Bumitama Agri remains as our top sector pick. We pare down our TP to SGD1.45 from SGD1.66, as we lower our CPO price assumptions to MYR2,400 per tonne for CY14 and MYR2,500 per tonne for CY15. We believe a growth stock with a good proportion of prime age trees such as Bumitama Agri would still outperform the sector in a low price environment like the current one. Maintain BUY.
Cut in CPO price assumption. We have cut our CPO price assumption for CY14 to MYR2,400 per tonne from MYR2,700 previously. We also pare down our CY15 assumption to MYR2,500 from MYR2,900 previously. As a result, our earnings forecasts for the company drops by 13.8% to IDR1,222bn for CY14 and by 10.1% to IDR1,552bn for CY15.
Palm oil prices close to bottom. We believe palm oil prices are weeks away from a bottom and should strengthen in the 4Q as well as in CY15. That said, the current low levels could pull down the full-year average - hence the cut in our assumptions.
Still inexpensive. Following the earnings cut, Bumitama Agri is tradingat 14.7x CY14 and 11.6x CY15 earnings. We continue to like the stock as we expect the company to deliver good earnings with production coming in strongly.

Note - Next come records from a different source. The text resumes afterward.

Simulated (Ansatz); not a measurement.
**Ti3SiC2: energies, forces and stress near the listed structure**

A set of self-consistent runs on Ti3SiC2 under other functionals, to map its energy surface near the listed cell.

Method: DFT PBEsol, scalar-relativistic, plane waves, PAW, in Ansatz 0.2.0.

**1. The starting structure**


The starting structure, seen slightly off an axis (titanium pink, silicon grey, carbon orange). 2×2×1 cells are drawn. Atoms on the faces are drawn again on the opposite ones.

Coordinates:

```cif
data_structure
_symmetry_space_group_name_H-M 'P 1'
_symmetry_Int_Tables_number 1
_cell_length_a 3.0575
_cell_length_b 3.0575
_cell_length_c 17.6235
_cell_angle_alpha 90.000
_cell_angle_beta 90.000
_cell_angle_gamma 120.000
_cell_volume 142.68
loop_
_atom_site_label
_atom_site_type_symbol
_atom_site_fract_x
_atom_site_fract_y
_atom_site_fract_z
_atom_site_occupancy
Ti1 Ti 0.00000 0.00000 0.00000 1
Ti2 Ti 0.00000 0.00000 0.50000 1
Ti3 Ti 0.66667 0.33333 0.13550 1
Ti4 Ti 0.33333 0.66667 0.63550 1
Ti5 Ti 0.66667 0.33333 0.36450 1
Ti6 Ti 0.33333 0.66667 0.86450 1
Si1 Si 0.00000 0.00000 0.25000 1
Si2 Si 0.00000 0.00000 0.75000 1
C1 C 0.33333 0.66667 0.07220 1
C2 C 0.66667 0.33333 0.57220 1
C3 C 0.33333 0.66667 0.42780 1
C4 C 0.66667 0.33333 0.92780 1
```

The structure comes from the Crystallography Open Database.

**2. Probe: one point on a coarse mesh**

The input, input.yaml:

Production growth has further upside. We have raised our nucleus FFB production growth estimate to 27% for CY14 from 20%. Its production has done well this year - 1H production levels surged by 37% y-o-y, and we believe there is still upside to its production growth for CY14. Assuming 3QFY14 FFB production rises by 3% sequentially from the 372k tonnes achieved in 2Q, this would represent a 49% y-o-y growth, bringing 9M cumulative production growth to 41%. We are maintaining our CY15 production growth projection at 18.5%.
Earnings delivery to remain solid. We expect Bumitama Agri to continue to deliver steady earnings for the rest of the year and in 2015. This is due to the rising proportion of prime age trees, which we estimate to stand at 62% of its total mature area compared with 52% in 2013.